"write drunk. edit sober." - ernest hemingway
not exactly my favorite author, but consider that quote a disclaimer to this blog. actually, just the first part. you will probably come across content that cannot be unread or unseen; courtesy of my awesome ability to filter the internet for totally useless information (often but not always), inebriated.
i also think the best parts of my life are the the strange people i meet and the conversations i end up having with them. these things need to be written down so i don't forget. hopefully for my readers, they will serve as some form of amusement.
today, i will introduce you to michael (mee-kahl?)--the french baker that usually makes my coffee. i've been going to this particular french-vietnamese bakery for over a year, long enough for us to have a relationship beyond the transaction. if time permits, he takes a break and we sit outside and chat over a cigarette. during one of our earlier conversations, he taught be a bunch of french words but unfortunately i'm only able to remember one: gateux. cake! i've never had their cakes before and i'm kind of afraid of trying it, ever. i feel like it will suck and i will like michael less because he lacks baking skills and the fact that he makes the perfect cafe sua da (condensed milk ratio is key) won't compensate for it. i know, i'm petty.

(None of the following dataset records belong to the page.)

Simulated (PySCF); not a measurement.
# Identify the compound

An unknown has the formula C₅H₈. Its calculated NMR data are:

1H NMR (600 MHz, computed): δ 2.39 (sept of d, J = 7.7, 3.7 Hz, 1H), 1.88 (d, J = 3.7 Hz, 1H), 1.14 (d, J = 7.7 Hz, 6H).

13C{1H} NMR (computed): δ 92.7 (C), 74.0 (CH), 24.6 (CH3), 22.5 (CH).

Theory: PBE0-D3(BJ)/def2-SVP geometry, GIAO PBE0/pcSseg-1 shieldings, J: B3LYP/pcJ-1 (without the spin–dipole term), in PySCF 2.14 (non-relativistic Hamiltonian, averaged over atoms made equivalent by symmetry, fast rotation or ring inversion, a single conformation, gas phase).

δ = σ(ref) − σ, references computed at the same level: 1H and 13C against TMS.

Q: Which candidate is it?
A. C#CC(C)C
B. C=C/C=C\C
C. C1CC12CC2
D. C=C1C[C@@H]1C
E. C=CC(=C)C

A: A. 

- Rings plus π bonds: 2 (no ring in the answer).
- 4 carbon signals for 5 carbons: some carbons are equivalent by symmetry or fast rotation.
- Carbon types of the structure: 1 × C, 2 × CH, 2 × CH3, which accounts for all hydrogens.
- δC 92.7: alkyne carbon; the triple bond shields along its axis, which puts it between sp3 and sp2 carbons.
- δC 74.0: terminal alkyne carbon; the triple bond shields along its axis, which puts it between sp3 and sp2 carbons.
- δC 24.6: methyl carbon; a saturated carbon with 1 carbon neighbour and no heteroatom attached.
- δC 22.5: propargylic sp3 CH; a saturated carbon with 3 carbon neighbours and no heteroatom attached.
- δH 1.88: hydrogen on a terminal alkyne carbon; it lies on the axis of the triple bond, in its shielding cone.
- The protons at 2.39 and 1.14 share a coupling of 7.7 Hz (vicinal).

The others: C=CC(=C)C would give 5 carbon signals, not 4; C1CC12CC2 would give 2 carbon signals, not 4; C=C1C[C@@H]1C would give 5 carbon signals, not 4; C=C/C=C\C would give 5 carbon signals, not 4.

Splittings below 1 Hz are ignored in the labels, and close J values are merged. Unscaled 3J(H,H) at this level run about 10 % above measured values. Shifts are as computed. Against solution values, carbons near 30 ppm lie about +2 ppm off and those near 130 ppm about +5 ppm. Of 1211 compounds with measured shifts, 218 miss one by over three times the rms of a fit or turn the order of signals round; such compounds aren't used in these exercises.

it's raining, i'm running late and shivering and there is a customer ahead of me. a new girl started working there recently, but i've not had to deal with her until today. but michael's occupied so she asked if she could help me. i mumbled something along the lines of "i'd rather have him make it" and before i could even finish the sentence, i felt like a total asshole. i'm not sure how offended she was. i tried to apologise as i'm paying for my coffee but that was in mumbles, too so who knows what might be in my coffee next time michael's not there...
i wasn't intending to linger today, but i felt silly after that social hiccup. the remedy? michael and a virginia slim ultra light menthol. as he's sitting across from me in a white t-shirt and pants, i realise how very un-bakerish he would be if you take him out of his element. nothing stands out about him until he opens his mouth and the charming accent is revealed. he lights my cigarette first and then lights his own, a marlboro red. the awning doesn't provide much cover and i'm freezing. staring at him in his thin white shirt makes me colder. the customer from earlier returned and asked michael for napkins, i thought it was strange that he didn't go inside and take some from the dispenser himself. we talk, about work. i ask him who the girl inside is and learned that she is his boss's husband's daughter. it suddenly dawned on me how much i knew about their family. the owner had shown me a picture of her son on her phone once, he's 32 and lives in france (she said he got deported, i did not ask why). i had met two of her other sons when they worked at the bakery: one now works at pepboys and the other one is still in highschool. i've also met her daughter, but never knew that the husband had his own. the only child they have together is the youngest son. he also seemed like the least dysfunctional of the bunch, but it could just be he's too young to know that life is gonna suck.
i don't finish my cigarette--it's too cold to sit outside. he sends me off with his usual goodbye line "don't kill your boss!" to which i reply "we'll see."
Man, I've missed your writing. Welcome back, love. I wonder if I know of this bakery...
ReplyDeleteI also LOVE that quote, even though I'm also not a very big Hemingway fan! I think he should have written and edited drunk. Might make his writing a bit more lively.